That’s how I feel about a lot of the conversations currently surrounding corporate purpose, especially the ones you see in popular media.
We’ve had a lot of soul-searching recently about whether corporations should be run to benefit society overall, or whether they should be run to benefit their shareholders alone. But that conversation is incoherent unless you first clarify your perspective. Are you looking at things from outside the corporation, in terms of structuring our overall legal and societal institutions? Or are you looking at things from inside the corporation, in terms of how corporate managers should understand their jobs and their own roles?
From a societal, or Doylist, perspective, I don’t think there’s any dispute that corporations exist to serve the community as a whole. We charter corporations, we create rules for their operation, we develop infrastructure to facilitate investing, all because we believe that on balance, corporations are (or can be) a net good. They are an efficient way of doing business, which means they contribute to innovation and economic development, provide necessary (or even just enjoyable) goods and services, generate wealth not only for investors, but also for workers and governments (through tax payments). They can provide outlets for creativity and generally contribute to human flourishing. That is the social purpose of a corporation.

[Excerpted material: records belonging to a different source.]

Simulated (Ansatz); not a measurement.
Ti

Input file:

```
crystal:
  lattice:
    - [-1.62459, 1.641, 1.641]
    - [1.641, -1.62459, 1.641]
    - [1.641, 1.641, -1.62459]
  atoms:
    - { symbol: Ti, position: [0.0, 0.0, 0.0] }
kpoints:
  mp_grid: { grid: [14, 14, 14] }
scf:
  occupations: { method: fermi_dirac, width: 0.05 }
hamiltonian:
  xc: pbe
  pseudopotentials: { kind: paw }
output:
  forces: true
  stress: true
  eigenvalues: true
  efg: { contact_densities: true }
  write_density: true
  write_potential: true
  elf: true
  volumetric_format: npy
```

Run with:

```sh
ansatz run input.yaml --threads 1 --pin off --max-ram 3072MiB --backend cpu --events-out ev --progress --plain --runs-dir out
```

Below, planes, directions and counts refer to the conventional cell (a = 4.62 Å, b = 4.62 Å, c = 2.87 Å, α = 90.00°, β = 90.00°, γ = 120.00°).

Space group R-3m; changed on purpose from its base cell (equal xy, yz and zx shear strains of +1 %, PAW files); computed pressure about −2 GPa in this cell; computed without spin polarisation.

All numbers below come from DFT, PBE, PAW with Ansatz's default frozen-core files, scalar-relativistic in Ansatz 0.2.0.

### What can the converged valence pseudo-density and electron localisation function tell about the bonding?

But corporations harness and coordinate labor and capital on a potentially global scale, and thus are very powerful tools. Any form of power can be misused. Corporations might exploit and injure workers, or consumers, or the environment, perhaps to the point where the benefits are not worth the costs. Thus, we need to arrange our societal institutions to minimize these harms, and maximize the benefits.
Corporate purpose debates are not about those principles – on which, I suspect, everyone agrees. The debate about corporate purpose is a debate about method. If we agree that corporations exist to benefit society, and if we agree that we need some kind of legal and/or market structure to ensure this occurs, what does that structure look like?
And this is when we switch to the Watsonian perspective, from within the corporation itself. And here, the question is, is it better that corporate managers understand themselves to be servants of society, and manage the corporation to effectuate that purpose? Or is it better if managers understand themselves to be serving investors, while other societal institutions – regulation, contract law, and the like – protect the rest of society?
This is a point I’ve made repeatedly, most recently in Beyond Internal and External, but also in Not Everything is About Investors, and I’m hardly the first to do so. For example, though Henry Hansmann’s & Reinier Kraakman’s essay, The End of History for Corporate Law, has received its share of ribbing for being a bit premature, it lays out this framework very neatly, while arguing that society overall benefits if managers focus on investors, while we reserve other types of regulation to protect non-investor constituencies.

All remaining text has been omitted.